Environmental bills survive legislative house of origin and inch closer to a final decision.
SACRAMENTO — The United States is pulling out from the Paris Agreement on climate change but Pres. Donald J. Trump’s recent announcement does not appear to be slowing down California’s attempts to address apocalyptic environmental predictions such as sea level rise.
An amended version of Assembly Bill 184 (AB 184) is being fleshed out in the California State Senate, with members of the upper legislative house’s Natural Resources and Water Committee recently deliberating the proposal in a hearing.
AB 184 initially proposed to make planning tools available indefinitely for sea level rise initiatives. Assembly member Marc Berman, D-Palo Alto, proposed the legislation in hopes of updating a 2014 law that established a statewide online database for sea level rise modeling and planning.
A modified version of the bill – which was overwhelmingly approved by Assembly members in late April – would maintain the state’s efforts alive through at least Jan. 1, 2023.
The effects of climate change and sea level rise are being felt along the California coast, according to an Assembly floor legislative analysis.
“According to Ocean Protection Council (OPC), climate change has already caused eight inches of sea level rise at the San Francisco tidal gauge and scientists project an additional 3 to 5.5 feet or more of rising sea levels by 2100, within the lifetime of children born today,” the legislative analysis stated. “These higher water levels amplify the flooding that occurs during El Niño periods and coastal storms.”
The Natural Resources Agency, or NRA, is currently required to maintain a “Planning for Sea Level Rise Database” in conjunction with the Ocean Protection Council. NRA staff would update the database with information provided to it from public and private entities.
Maintaining a database for sea level rise modeling and planning could cost the state $65,000 annually.
Other attempts to address climate change and sea level rise include the Water Quality, Supply, and Infrastructure Improvement Act of 2014, also known as Proposition 1. The act includes a $7 billion bond, about half of which would be spent on projects focusing on climate change and sea level rise adaptation, according to an Assembly analysis of AB 184.
Rigs-to-Reefs Program Proposal
In a separate action the State Senate approved a rigs-to-reefs bill by a 30-4 vote on May 30.
Senate Bill 588 (SB 588) is now being deliberated by the Assembly and could go to Gov. Jerry Brown’s desk if approved. The proposal aims to require decommissioned offshore oilrigs to be converted into an underwater artificial reef.

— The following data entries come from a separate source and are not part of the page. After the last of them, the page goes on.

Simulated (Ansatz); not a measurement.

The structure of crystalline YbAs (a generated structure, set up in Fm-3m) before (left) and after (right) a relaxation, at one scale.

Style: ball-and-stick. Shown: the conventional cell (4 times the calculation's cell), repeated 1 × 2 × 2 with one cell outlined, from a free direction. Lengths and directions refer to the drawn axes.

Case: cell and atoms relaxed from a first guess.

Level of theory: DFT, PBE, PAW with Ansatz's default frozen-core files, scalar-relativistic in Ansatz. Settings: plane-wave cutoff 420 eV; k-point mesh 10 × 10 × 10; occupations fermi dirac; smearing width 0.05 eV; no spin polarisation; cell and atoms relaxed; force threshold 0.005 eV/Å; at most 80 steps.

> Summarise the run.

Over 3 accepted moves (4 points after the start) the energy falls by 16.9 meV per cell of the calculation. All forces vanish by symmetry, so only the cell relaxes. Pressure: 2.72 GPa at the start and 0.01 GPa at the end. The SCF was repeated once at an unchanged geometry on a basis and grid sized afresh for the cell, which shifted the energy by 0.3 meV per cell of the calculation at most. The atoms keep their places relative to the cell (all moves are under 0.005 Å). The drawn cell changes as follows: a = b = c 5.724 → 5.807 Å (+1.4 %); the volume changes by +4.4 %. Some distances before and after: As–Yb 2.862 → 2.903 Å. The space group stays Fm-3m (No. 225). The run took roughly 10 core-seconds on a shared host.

Current law requires decommissioned oilrigs and platforms to be removed at the end of production runs. The surrounding marine environment must be restored to its natural condition once the rigs and platforms are removed.
State Sen. Robert Hertzberg proposed the rigs-to-reefs bill to give oil companies a mechanism to apply for state funding.
“Oil companies have expressed an interest in decommissioning the aging platforms, but the current process for fully decommissioning and removing oil rigs in their entirety will destroy this valuable habitat. In addition, full removal of platforms is extremely expensive,” a legislative analysis stated of Hertzberg’s position. “Since federal law requires operators to continue pumping oil and gas until they have a decommissioning permit, there is an economic incentive for oil companies to keep pumping offshore oil. The longer this continues the more oil is pumped.
“Unfortunately, [the existing rigs-to-reefs law] did not specify several important steps in the permitting process and no funding has been appropriated … for the [rigs-to-reefs] program,” the legislative analysis continued of Hertzberg’s position.
Of course the rigs-to-reefs process is not cheap. A legislative analysis of SB 588 stated such a conversion could cost “in the mid- to high-millions per year.”
Revenue from the rigs-to-reefs program are also unknown at this time, according to the State Senate’s legislative analysis, but could be “in the hundreds of millions over time.”
Opponents of SB 588 stated the proposed rigs-to-reefs program does not properly address several environmental, legal and safety concerns.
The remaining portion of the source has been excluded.